“I have been doing this sort of thing for quite a while now.”
I am not sure anyone should write a cookery book until they reach a certain age. It is quite possible to open a food business with a dozen or so recipes, but that does not constitute a book of knowledge. It is down vocabulary and experience. And as a lot, probably most, are ghost written these days, there is no voice.
Rowley Leigh has plenty of voice to go along with his experience. He recalls unloading the first lorry load of produce delivered from the Paris markets at Rungis back in 1979. He has been at the helm of two of west London’s most fashionable restaurants Kensington Place and then Le Café Anglais, so he has built a fine repertoire of trusted post Elizabeth David style classics which he shared in the Financial Times for many years which form the back bone of this collection of monthly highlights.
There is a modesty and honesty to his writing and to his recipes. “Good cooks love a snowy head of cauliflower for the thing of beauty it is…”
And he slips in some technical and historical notes that might appear on a TV quiz like QI. “Classically crème Dubarry would be thickened with a béchamel sauce and a potage Dubarry with potatoes. I prefer to use rice…” Plus there is a little backgrounder on the salacious Comtesse Dubarry herself.
You feel the effort that has gone into the cooking and his frustration when the Times columnist Bernard Levin “spurned the scallops and foie gras, ignored the turbot and the pheasant and contemptuously murmured that he would just have an omelette.”
But then Leigh trained with the Roux brothers who used to audition young chefs by asking them to prepare an omelette, so his technique is worth listening to…”Heat the pan with the merest film of cooking oil with the suspicion of a heat haze. Add the butter and quickly…”

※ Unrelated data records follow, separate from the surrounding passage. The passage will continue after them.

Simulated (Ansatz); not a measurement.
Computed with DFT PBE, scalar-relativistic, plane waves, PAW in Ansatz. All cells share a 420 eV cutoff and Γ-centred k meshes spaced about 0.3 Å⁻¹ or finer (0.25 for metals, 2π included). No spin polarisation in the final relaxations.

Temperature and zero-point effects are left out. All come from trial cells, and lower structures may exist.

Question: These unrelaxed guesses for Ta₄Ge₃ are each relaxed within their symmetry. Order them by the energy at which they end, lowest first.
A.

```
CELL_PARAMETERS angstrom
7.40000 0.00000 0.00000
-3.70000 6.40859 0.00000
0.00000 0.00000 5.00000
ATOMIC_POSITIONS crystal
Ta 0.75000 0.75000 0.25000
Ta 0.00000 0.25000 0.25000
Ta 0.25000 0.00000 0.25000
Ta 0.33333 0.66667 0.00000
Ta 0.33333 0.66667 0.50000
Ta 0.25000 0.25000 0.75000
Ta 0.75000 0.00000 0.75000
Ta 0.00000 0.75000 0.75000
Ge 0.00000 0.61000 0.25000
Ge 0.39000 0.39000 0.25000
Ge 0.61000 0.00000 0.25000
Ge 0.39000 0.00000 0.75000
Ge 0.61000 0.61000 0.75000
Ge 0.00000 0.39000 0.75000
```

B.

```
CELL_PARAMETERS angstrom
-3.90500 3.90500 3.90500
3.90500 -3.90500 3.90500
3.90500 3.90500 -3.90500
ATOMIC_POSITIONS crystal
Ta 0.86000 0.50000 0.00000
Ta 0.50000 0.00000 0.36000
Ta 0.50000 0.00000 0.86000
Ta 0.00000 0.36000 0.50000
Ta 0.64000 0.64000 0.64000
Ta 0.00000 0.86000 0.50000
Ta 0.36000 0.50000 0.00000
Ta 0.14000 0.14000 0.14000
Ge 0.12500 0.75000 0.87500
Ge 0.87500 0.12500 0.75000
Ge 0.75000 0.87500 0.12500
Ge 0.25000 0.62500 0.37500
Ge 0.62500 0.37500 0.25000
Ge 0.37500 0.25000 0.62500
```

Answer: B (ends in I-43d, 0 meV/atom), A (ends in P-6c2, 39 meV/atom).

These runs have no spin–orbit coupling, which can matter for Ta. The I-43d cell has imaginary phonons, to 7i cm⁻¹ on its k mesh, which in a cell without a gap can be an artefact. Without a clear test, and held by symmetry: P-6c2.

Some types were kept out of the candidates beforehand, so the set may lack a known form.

His Bolognese – a ragu in fact – is worth the price of the book as are many other recipes which offer a year’s worth of pleasure as much in the reading and cooking as the eating. There are little instructive tricks like marinating all the ingredients for a fish soup overnight in white wine before the cooking and then thinning the mayonnaise for the rouille with a little of the soup itself.
You might presume that such a work would have been snapped up by a mainstream UK publisher with a healthy advance – after all, to anyone in the know – many of whom are listed in the back as supporters – this is probably going to sit alongside Simon Hopkinson and Lindsey Bareham’s Roast Chicken and Other Stories, which was nominated as the Waitrose food book of the decade. No such antecedents, as it comes from the crowd sourcing Internet start-up Unbound.
The evocative still life photograpy by Andy Sewell is equally awe-struck by the thing of beauty that it is.